Written Testimony of Demitrious Dimitriou, Richard Flamm and Mark L. Tuft - Center for Professional Responsibility

Written Testimony of Demitrious Dimitriou, Richard Flamm and Mark L. Tuft
Bar Association of San Francisco

January 26, 1999


Nancy J. Moore
Chief Reporter
ABA Commission on Evaluation of
Rules of Professional Conduct
Rutgers School of Law
Fifth and Penn Streets
Camden, New Jersey 08102

Re: Comments on Proposed Revised Rule 1.6---Draft No.6

Dear Professor Moore:

The Bar Association of San Francisco responds to the request for written comments on proposed revised model rules of professional conduct in conjunction with the ABA Commission's public hearing on February 4, 1999 at the ABA mid-year meeting in Los Angeles. The Bar Association of San Francisco is a member of the Advisory Council and its Legal Ethics Committee is involved in analyzing the work of the Commission.

The Bar Association of San Francisco urges the Commission to disapprove Draft No. 6 of proposed revised Rule 1.6 and to re-examine the policy considerations that underlie the lawyer's duty of confidentiality.

Our Association is particularly concerned with the proposed revisions to Rule 1.6 (b), which are at cross purposes to the societal importance of the client-attorney relationship and the role of the lawyer in that relationship. The common law has consistently recognized the need for the lawyer to maintain inviolate the trust and confidence of the client which is the hallmark of the client-lawyer relationship. The public policy of creating a confidential relationship that encourages frank discussions between the client and the lawyer on all matters, including alleged crimes and civil frauds, traditionally outweighs the role of the lawyer as a whistle blower in society. In the view of this Association, practicing lawyers perform a greater social good in counseling clients confidentially about their legal problems, including clients who are viewed as acting wrongfully. The extent to which a lawyer is permitted to disclose a client's confidence would inhibit the client from revealing material information to the lawyer and the lawyer's ability to properly counsel the client. It is difficult for this Association to conceive how a lawyer could properly present a client and at the same time act as provided in proposed Rule 1.6(b)(2) or (3) consistent with the lawyer's duties of loyalty and competence.

The proposed revisions to the rule represent a major departure from normative professional standards and do not appear to represent a "minimalist" approach which the Commission has stated to be its charge in considering the model rules. The broadly defined disclosures adverse to the client appear to be an attempt to protect the lawyer's interest where the client is believed to have "abused" the client-lawyer relationship. Academics may view these amendments as enhancing the image of lawyers and the legal profession, but in actual practice promulgating such a rule would more likely result in greater harm to clients, create more conflicts of interest and increase civil liability.

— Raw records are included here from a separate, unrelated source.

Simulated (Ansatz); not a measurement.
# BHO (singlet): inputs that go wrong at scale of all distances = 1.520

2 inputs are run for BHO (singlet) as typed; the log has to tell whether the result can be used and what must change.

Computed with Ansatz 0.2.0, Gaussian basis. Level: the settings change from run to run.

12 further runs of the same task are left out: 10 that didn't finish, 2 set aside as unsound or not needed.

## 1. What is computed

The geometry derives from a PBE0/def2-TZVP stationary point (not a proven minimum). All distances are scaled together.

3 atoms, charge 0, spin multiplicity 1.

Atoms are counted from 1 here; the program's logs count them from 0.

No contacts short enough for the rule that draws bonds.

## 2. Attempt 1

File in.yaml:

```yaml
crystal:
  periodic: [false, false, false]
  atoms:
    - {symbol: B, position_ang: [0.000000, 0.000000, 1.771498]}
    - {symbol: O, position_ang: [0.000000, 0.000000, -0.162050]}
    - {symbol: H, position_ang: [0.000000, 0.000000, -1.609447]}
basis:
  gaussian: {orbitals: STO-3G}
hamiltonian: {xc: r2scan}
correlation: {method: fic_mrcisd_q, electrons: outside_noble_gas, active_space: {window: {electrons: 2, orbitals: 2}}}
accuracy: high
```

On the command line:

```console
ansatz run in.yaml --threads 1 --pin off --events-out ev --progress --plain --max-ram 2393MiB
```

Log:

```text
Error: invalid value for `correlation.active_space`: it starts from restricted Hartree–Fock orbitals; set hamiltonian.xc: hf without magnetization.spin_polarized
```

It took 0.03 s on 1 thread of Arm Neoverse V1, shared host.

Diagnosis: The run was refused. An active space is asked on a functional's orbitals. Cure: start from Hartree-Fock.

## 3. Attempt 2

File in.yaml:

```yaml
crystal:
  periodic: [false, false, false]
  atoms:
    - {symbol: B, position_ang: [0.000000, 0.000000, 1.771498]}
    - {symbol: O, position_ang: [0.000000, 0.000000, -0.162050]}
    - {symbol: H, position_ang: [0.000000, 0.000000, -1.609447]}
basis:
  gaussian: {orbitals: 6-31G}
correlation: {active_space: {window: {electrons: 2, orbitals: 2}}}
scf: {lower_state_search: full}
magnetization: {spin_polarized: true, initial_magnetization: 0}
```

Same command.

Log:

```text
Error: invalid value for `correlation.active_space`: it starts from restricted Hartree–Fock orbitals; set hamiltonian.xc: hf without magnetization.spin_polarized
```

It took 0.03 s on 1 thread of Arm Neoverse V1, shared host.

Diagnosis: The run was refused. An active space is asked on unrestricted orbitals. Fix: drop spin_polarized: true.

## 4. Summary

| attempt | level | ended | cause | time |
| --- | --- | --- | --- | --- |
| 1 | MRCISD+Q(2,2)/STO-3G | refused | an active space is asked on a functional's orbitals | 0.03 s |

This Association recommends that the Commission take a different conceptual approach to reconciling the attorney's duty of confidentiality with the attorney's obligation to the legal system by focusing on the lawyer's conduct rather than on the conduct of the client. We believe that addressing the rules of professional conduct that govern the lawyer's conduct in the relationship, such as Rule 1.2(d) and (e), 1.16(a)(1) and (b)(1) and (2), Rule 2.1, Rule 3.3, Rule 4.1 and Rule 8.4, is more appropriate than focusing on the client's conduct as a basis for creating broad inroads into the duty of confidentiality and altering the lawyer's role in the client-attorney relationship from counselor to whistle blower. It appears that the underlying concern warranting the proposed revisions to Rule 1.6 is the inability of the lawyer to abide by other rules of professional conduct and ethical principles to avoid the situations raised in subparts (b) and (c). As in the case of client perjury and other wrongful client conduct, competent attorneys do not serve in the role of judge or jury of their client's conduct; rather, they exercise independent professional judgment in representing the client and in rendering candid advice. In the view of this Association, there is a greater need today to protect the privacy interests of individual clients and to preserve the duty of confidentiality rather than attempting to revitalize the Kutak Commission's original proposals which were rejected by the House of Delegates in 1983. Likewise, the proposed amendment to Rule 1.6(b) permitting lawyers to disclose confidential information to rectify consequences of a client's criminal or fraudulent act was rejected by the House of Delegates in 1991. There is an absence of empirical evidence to justify revisiting such restrictions on the duty of confidentiality in modern practice.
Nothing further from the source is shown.